It's a drain on your time, effort and budget to try to sell to prospects who either can't or won't buy. While your prospects must have the authority and money to invest, they also need to have some pain points in their business that need solving for the company to grow and function successfully. Without those, there's no need to buy.

Dan Tyre, sales director at HubSpot, says it's up to salespeople to uncover business pain points as quickly as possible by asking effective sales questions. In this issue of Promotional Consultant Today, we dig into eight questions that can help you identify a customer's pain points.

1. What's the biggest inhibitor to company growth? This question gets straight to the heart of the matter. Since many prospects likely haven't considered this question, it also positions sales professionals as thoughtful and credible. Tyre says business pain typically is related to revenue, customers, employees, product or investment capital.

2. What's your biggest hairball? Consider this a more lighthearted version of the first question. Tyre likes to use it because it has personality and evokes an image of chaos that people can relate to. It's also more personal. You're asking prospects what's painful to them.

3. What does your boss obsess about? If you're talking to someone a few levels below the top dog in an organization, this question can help you glean important insight. A manager's pain points usually filter down into direct reports, and while they don't view pain in the same way, a win for the manager is often a win for the entire team as well.

4. What takes up the most time in your day? Salespeople know that prospects care more about value than features, and this question reveals the concrete value of your offering. Ask your prospect how solving a business pain would impact their team. Would it save them two hours in a workday? Could they reduce their time spent in meetings? Dig deeper to see exactly how you could help.

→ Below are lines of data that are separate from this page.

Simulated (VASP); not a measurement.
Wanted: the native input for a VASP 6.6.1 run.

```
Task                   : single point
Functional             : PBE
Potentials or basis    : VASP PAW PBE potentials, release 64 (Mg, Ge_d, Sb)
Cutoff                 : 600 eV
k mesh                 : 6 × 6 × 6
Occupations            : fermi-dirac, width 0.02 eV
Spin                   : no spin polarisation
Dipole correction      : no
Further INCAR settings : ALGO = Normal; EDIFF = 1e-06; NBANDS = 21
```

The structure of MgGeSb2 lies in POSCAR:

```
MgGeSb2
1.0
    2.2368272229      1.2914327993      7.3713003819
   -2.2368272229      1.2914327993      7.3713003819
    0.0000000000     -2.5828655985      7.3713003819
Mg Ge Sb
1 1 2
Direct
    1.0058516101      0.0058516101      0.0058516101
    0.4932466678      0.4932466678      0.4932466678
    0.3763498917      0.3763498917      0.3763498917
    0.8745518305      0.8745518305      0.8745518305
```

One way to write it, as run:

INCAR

5. What has been repeatedly discussed at meetings? Business pain can't be fixed quickly or easily. What keeps the company president or CEO up at night? What do senior managers put on their quarterly planning agendas? What do employees talk about constantly? Look for this kind of business pain.

6. What are your gripes? Tyre says this question might seem petty, but it'll give you valuable insight. What begins as a complaint about running out of copier paper might reveal bigger pain points such as a reduced budget. A copy paper complaint might seem minor, but it can shed light on a larger issue that you have the resources to solve.

7. Why are we losing deals? If you offer more features at a higher cost than a competitor but you're still losing deals to them, you've uncovered budget as a business pain point. Tyre encourages salespeople to contemplate whether they need to get better at selling or trimming unnecessary services or features from certain plans.

8. Why are customers churning? Just because you close a deal doesn't mean your client's pain points go away. Consider why customers are dropping your business and address those pain points just as you would in the sales process.

True business pain isn't something that would just be nice to solve. It's something that must be addressed immediately and effectively. Before your next sales call, use the questions above to figure out the business pain points that ail your prospects.